On Wed, Oct 17, 2018 at 7:20 AM, Andrey Konovalov andreyknvl@google.com wrote:
On Wed, Oct 17, 2018 at 4:06 PM, Vincenzo Frascino vincenzo.frascino@arm.com wrote:
Hi Andrey, I have been thinking a bit lately on how to address the problem of user tagged pointers passed to the kernel through syscalls, and IMHO probably the best way we have to catch them all and make sure that the approach is maintainable in the long term is to introduce shims that tag/untag the pointers passed to the kernel.

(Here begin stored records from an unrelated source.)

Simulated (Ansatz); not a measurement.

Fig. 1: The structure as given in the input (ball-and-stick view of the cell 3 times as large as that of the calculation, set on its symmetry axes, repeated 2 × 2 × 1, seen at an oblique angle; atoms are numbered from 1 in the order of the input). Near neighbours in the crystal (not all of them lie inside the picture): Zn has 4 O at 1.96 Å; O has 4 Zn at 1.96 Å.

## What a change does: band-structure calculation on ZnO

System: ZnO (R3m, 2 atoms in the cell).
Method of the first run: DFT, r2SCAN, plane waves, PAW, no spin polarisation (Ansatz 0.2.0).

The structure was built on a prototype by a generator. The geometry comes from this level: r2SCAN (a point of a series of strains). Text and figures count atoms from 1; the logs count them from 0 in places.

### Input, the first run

In details, what I am proposing can live either in userspace (preferred solution so that we do not have to relax the ABI) or in kernel space and can be summarized as follows:
- A shim is specific to a syscall and is called by the libc when it needs to invoke the respective syscall.
- It is required only if the syscall accepts pointers.
- It saves the tags of a pointers passed to the syscall in memory (same approach if the we are passing a struct that contains pointers to the kernel, with the difference that all the tags of the pointers in the struct need to be saved singularly)
- Untags the pointers
- Invokes the syscall
- Retags the pointers with the tags stored in memory
- Returns
What do you think?
Hi Vincenzo,
If I correctly understand what you are proposing, I'm not sure if that would work with the countless number of different ioctl calls. For example when an ioctl accepts a struct with a bunch of pointer fields. In this case a shim like the one you propose can't live in userspace, since libc doesn't know about the interface of all ioctls, so it can't know which fields to untag. The kernel knows about those interfaces (since the kernel implements them), but then we would need a custom shim for each ioctl variation, which doesn't seem practical.
The current patchset handles majority of pointers in a just a few common places, like copy_from_user. Userspace shims will need to untag & retag all pointer arguments - we are looking at hundreds if not thousands of shims. They will also be located in a different code base from the syscall / ioctl implementations, which would make them impossible to keep up to date.